Twitter will reportedly cave in for billionaire tech entrepreneur Elon Musk’s data demands, after the Tesla CEO threatened to pull out of the takeover deal worth $US44b ($A61b).
Musk recently stated the deal was “temporarily on hold” due to the 50-year-old wanting clarification on how many of the platform’s users were bots or spam accounts, something he’s been an open critic of.
The board will now acquiesce Musk’s demands, offering him access to the full cache of data of over 500 million daily posts on the platform.
The entrepreneur is considered extremely outspoken and opinionated on Twitter, with his personal account having just shy of 100 million followers and consistently trending with every post.

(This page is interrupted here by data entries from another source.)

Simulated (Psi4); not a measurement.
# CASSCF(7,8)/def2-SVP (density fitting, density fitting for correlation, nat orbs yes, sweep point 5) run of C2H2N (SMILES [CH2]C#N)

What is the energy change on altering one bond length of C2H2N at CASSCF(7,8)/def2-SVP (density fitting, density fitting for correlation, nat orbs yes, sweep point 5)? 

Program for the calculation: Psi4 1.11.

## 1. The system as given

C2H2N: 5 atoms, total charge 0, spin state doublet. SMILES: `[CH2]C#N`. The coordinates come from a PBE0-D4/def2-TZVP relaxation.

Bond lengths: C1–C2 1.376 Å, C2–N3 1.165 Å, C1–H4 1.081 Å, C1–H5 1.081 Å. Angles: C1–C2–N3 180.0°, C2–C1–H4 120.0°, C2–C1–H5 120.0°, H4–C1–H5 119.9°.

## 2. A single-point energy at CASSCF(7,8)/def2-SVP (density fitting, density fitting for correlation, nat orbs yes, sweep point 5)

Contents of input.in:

Musk accused Twitter of “resisting and thwarting” his right to information about fake account policy and data, claiming that up to half of the 229 million active users could be bogus; the social media platform says that number is closer to five per cent.
Twitter CEO Parag Agrawal said last month that the company had already explained how it sorts through fake accounts.
“We shared an overview of the estimation process with Elon a week ago and look forward to continuing the conversation with him, and all of you,” he said.
“Spammers are sophisticated and hard to catch.”
The letter sent by Musk’s legal team on Monday said that he believes Twitter is “transparently refusing to comply with its obligations under the merger agreement, which is causing further suspicion that the company is withholding the requested data due to concern for what Musk’s own analysis of that data will uncover,” sparking a chain of media exchanges.
The letter also added that Musk reserved the right to terminate the agreement at any stage before the merger was finalised.
He could be hit with a $1 billion break-up fee if that happened, something which financial commentators described as “loose change” for the world’s richest man.